Plog & Stein, P.C. is a Denver area family law firm whose practice has been solely dedicated to family law for roughly a decade. A major aspect of our caseload over the years has been divorce. A major aspect of our divorce practice over the years has related to division of marital property. A major facet of marital property division over the years has been disposition of the marital home.
Back in the late 1990's and into the early mid-2000's, the major asset held by a couple in a divorce case was their home. Back then, people actually fought over homes in terms of who would keep the home and how much the person leaving it was going to get. Now, as then, there are essentially three options for disposition of a home in a divorce case:
1. The wife keeps the home.
2. The husband keeps the home.
3. The home is sold.
Again, these three options are the same today. However, in what I will call the "olden days," if husband or wife was going to keep the home, generally the parties would have to agree upon the value or an expert home appraiser would be hired to provide a value. Back then, values were increasing and everyone wanted the house. Because values were increasing, the general outcome would be one party agreeing to keep the home and refinance it into his or her individual name. As part of the refinancing process, he or she would take out essentially half of the equity to be given to the other party. People gladly took on the debt alone, as there would be a pay day at the end based on increasing values. If neither party wanted the house, it was sold and the parties generally had equity to split.
One result of the increasing home values and so much equity accruing was that people would pull money out of their asset or investment via a second, or sometimes third, mortgage. People believed the good times would never end, and their homes almost became like personal banks from which to draw or borrow funds. Why not, the value was just going up?
The olden days are gone. As Denver area divorce attorneys, we have seen an alarming trend over the last 3 to 4 years. As we all know, home values have decreased significantly. In some areas of town, homes have decreased 25 - 30%, or more. Fortunately, we are not in Las Vegas or Phoenix, where values have dropped 50% or more. As a result, and factoring in the drain of equity via second and third mortgages, probably 9 out of 10 divorce clients come to us with no equity in their home, or so little equity that the house will be upside down after factoring in realtor fees if sold.
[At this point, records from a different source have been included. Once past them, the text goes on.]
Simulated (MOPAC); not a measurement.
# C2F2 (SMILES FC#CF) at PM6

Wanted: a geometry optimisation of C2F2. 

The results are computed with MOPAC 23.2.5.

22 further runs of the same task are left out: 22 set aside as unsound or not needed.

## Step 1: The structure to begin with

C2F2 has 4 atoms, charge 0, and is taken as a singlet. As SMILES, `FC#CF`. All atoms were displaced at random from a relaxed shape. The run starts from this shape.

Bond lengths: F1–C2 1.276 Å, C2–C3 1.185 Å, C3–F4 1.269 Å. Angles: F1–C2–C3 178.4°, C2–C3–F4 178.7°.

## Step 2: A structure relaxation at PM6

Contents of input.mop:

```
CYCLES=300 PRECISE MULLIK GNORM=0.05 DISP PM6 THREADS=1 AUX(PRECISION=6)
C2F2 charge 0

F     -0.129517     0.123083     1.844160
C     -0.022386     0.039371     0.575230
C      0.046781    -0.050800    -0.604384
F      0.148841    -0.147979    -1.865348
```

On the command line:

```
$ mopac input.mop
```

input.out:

As a result of the decreased home values, it seems as though no one wants the home. If they do, they have a much more difficult time refinancing solely into their individual names. In the olden days, when credit markets had not dried up and subprime loans were easier to get than a cold, people could refinance a home in 60 to 90 days, and divorce orders often reflected such. Today, if someone decides he or she will keep the home, some metro area judges have even been known to give people up to 3 years to refinance. For those lucky enough to have equity to divide, the party leaving the home may have to be resolved to waiting some time before his or her equity can be pulled out via a refinance.
Of course having to leave your name on the mortgage presents its own set of concerns. What if the spouse staying in the home defaults on the loan? The mortgage company will certainly come after both parties. Generally parties will agree, or courts will order, that the home be immediately sold in the event of a missed mortgage payment; this poses another challenge to our clients.
Let's assume that the parties agree, or the court orders, that the house will be sold. For the roughly 9 out of 10 families who are upside down, a sale will mean digging into their pockets or drawing from another asset to come to the table with money. Sometimes this can be tens of thousands of dollars. The reality is that the average family does not have that kind of money. Thus, reality further sets in, leaving them in the position of having essentially 2 options: short sale or foreclosure. I will state that prior to 2007, our attorneys had never heard the term "short sale." Today, it is commonplace. With no one wanting the marital home and no one having the funds to bring to the closing table, the reality is that short sale or foreclosure are now common resolutions to disposition of the marital home.
If one party wants to foreclose and the other does not, bankruptcy may be just around the corner. We sometimes see bankruptcies filed while the divorce case is pending. The insolvent party generally knows to do this before the court enters orders regarding the home. Some people get out of their court ordered or agreed upon orders regarding the home, after the fact, via Chapter 13, which can provide post divorce protections that Chapter 7 cannot. Thus, someone may have his or her debt absolved while the other is left holding the bag.
The primary thing that we attorneys can do today, besides remembering the olden days, is to make sure that we help our clients arrive at appropriate agreements, covering all the angles:
1. Providing your client who is keeping the home ample time, at least 1 year, to refinance prior to a forced sale.
2. Providing protective language to our clients not keeping the home, including insisting on a set time to refinance and insisting on language regarding sale in the event of a missed mortgage payment.
3. If our client is the one not keeping the home, we will generally insist on language indicating that the party keeping the home shall be solely responsible for any debt related to the home and shall indemnify and hold our client harmless.
4. In the event of a sale where there is no equity, we will insist on specific language indicating that any liabilities or money owed, including that to be brought to the closing table, will be split (generally equally). We will also insist on specific language as to the house being put on the market expeditiously and kept on the market, in sellable condition, until sold.
5. Sadly, in some cases, the parties actually agree that the home will go into foreclosure and that neither will be responsible for the debt, as they are both filing for bankruptcy.
At Plog & Stein, we hope that the good old days come back to Denver and that people are able to view their homes as an asset worth fighting over. Today, it seems people are left fighting over how to split a negative. Our attorneys can help you resolve what to do with your home in the divorce case, whether it is upside down or right side up. The key is specificity in any agreement or order.